You and I probably had a similar experience when we saw that plasma TV quality for the first time at our local Fry’s store.  The picture quality was so vivid and beautiful it seemed like you could reach in a grab that tropical fish.  The technology is truly wonderful but unofrtunately, plasma TVs have become the home’s equivalent of a gas-guzzling SUV, consuming two to three times more energy than other smaller types of TVs. In fact, some models, even when used only a few hours a day, will suck up as much electricity each year as a refrigerator. Powering a fancy TV and full-on entertainment system can add nearly $200 to a family’s annual energy bill.  In five years this will add up to a $1000 easy.  Plasma TVs are really a gift that keeps on taking.

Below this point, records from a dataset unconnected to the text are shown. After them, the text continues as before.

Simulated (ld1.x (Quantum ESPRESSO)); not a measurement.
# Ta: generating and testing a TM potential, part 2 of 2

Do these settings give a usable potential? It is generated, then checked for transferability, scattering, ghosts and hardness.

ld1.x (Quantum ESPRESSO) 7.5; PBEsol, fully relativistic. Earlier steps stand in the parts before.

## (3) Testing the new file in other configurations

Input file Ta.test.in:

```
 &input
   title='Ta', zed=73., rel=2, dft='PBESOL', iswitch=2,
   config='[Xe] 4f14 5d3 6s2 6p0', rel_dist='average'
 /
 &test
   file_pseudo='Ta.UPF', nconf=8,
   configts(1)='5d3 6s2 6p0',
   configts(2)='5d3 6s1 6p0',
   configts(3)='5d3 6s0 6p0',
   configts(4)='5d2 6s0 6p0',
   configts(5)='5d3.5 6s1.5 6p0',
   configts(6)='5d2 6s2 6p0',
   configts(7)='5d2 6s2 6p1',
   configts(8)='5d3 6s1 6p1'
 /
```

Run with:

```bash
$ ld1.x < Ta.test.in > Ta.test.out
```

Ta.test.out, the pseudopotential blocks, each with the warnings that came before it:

Comparison of energy suckers by California Energy Commission

Now if someone started regulating the size of TVs we can buy or own, most of us would have a serious conniption with this.  But wouldn’t it benefit us if we were made aware of extra energy expenses when shopping for a TV?  You may say, but wait, isn’t there the all mighty EnergyStar that should have bewarned us (yes I know it’s not a real word) about this blasphemy?  The problem with Energy Star tags right now is that they identify the most energy-efficient models, based on how much energy they save when the unit is off and not in the ON mode.  They won’t begin flagging the greenest televisions, when turned on, until late this year.

The biggest issue, as you see from the photo above, is not necessarily the type of technology.  Even though LCD screen TVs use considerably less energy than Plasma, both of these hogs are real hungry for energy.  The biggest factor in energy consumption is the set’s size.  Yes size matters.  After all, we can enjoy those smaller TVs, just as we enjoy small and fun cars that use way less gasoline than SUVs.

For example, a 28-inch conventional television set containing a cathode-ray picture tube, or CRT, for example, often uses about 100 watts of electricity. A 42-inch LCD set, a typical upgrade item, requires about twice that amount of electricity. But the real beast is the plasma set. A 42-inch model often sucks up 200 to 500 watts, and a 60-plus-inch plasma screen can consume 500 to 600 watts, depending on the model and programming, according to the Environmental Protection Agency.

Reality is those energy suckers in the corner are a lot of fun and they certainly are part of our society.  Some spend more time with their TV sets than with their family.  Some may say their TV is their family.  The only thing to remember here is that energy costs are going up and if you are concerned about your bills or the environment, it is a good idea to research what are the long term owning costs before buying a set.  If you are already a proud owner of Plasma TV, see if you can put in on of those Smart Strips that are really excellent at managing your entertainment system’s vampire energy when the unit is not in use.